I added two letters to the 1951 list of letters from Korea: 26 April and 19 May. Walt writes to his four-year-old son, Sib, about eating right, not playing in the street, and just generally being good. Happy Father’s Day.
As I’m beginning to transcribe Walt’s letters from 1945, here’s something for readers to keep an eye out for.

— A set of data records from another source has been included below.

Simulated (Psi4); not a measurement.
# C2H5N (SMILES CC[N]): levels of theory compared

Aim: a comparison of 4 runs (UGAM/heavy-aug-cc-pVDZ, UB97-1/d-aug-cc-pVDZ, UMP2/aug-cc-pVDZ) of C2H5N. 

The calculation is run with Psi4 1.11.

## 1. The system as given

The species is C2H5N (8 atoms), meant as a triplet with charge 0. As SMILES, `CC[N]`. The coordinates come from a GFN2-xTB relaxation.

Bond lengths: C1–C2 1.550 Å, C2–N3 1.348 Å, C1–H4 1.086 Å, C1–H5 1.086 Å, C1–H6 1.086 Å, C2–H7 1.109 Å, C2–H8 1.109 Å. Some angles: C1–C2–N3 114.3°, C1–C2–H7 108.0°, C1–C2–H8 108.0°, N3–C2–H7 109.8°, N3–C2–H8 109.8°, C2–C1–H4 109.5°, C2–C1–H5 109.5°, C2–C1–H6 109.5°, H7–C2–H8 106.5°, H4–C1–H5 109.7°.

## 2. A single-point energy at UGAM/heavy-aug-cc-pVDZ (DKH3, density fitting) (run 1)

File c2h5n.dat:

Charles Garner talks about a few incidents that he and his friends experienced in his letter to Ruth after Walt’s death, and he’s writing 7-8 years after the fact, so he can be forgiven for any mis-remembering. In a recent post, I quoted him, but stopped short of what he says happened to Walt in January 1945. Here’s the entire passage from p. 4:
And then a day or two after Thanksgiving, 1944 J. J. got hit & lost a hand. Dec. 4, 1944, some few days later, I lost an ear. Around Jan 5, 1945 Frank went west—& Pitt spent a couple of days on a raft. Pitt was the only one physically able to return to flying. He did so & flew close to 200 missions.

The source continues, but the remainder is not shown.